Theatre

The Last Bordello

Tron Theatre, Glasgow

Neil Cooper

****

WHEN the curtain opens at the start of David Leddy’s new play for his Fire Exit company in co-production with the Tron, it becomes clear that the six characters in search of an author onstage are as screwed up as the scrumpled programmes the audience have been tempted with at the door.

The scene is apparently a war-torn brothel in Gaza circa 1970, where David Rankine’s horny Palestinian teen Mitri has been sent by his brother to become a man. Ushered into a flamboyant world of madams, maids, harlots and whores of every shape, size, colour and persuasion, Mitri may go willingly, but he soon becomes complicit in his own slow torture.

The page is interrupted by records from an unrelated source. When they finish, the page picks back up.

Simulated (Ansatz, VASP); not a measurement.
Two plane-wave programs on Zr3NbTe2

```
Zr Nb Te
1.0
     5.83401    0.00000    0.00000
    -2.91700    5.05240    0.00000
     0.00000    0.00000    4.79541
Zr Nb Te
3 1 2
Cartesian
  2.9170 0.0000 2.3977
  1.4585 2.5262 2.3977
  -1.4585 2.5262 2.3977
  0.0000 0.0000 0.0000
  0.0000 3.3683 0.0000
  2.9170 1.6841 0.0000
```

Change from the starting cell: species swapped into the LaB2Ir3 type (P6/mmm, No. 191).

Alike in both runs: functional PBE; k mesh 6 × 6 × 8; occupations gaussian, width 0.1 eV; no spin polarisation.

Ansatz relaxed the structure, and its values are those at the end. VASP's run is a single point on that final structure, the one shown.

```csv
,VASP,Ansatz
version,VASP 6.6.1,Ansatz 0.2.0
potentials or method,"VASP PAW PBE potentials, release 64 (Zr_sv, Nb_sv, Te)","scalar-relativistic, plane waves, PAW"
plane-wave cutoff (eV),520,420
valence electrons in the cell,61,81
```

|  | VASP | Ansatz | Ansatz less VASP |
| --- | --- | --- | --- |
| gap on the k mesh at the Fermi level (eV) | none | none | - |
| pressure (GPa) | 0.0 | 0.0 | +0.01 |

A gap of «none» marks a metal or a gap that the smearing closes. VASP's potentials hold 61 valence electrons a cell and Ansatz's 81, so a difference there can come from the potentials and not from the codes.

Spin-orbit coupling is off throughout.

With the bombs outside sounding more like muffled depth charges, the sexual revolution may appear to be in full swing, but this is the brothel’s final day, a closing down sale of sorts where anything goes. To entertain Mitri, each takes it in turns to tell their story, so it becomes a parlour room cabaret while they wait on the Godot-like maestro, aka brothel-creeping ex con turned man of letters and unrepentant purveyor of the sacred and profane, Jean Genet. As his spirit haunts the place, so too do possibly second-hand memories of the bordello in Barcelona he made himself at home inside.

Leddy’s own production constructs an unhinged Russian doll of a play, where occupants of this self-created republic’s surface sumptuousness try on different identities for size as they shelter from the blast. As Helen McAlpine’s Darling, Vari Sylvester’s Irma, Irene Allan’s Madame, Apphia Campbell’s Virtue and Matthew McVarish’s sailor-suited and tellingly named Fassbinder lead us on towards the big reveal, image is everything in a last-gasp evocation of cracked and corrupted beauty.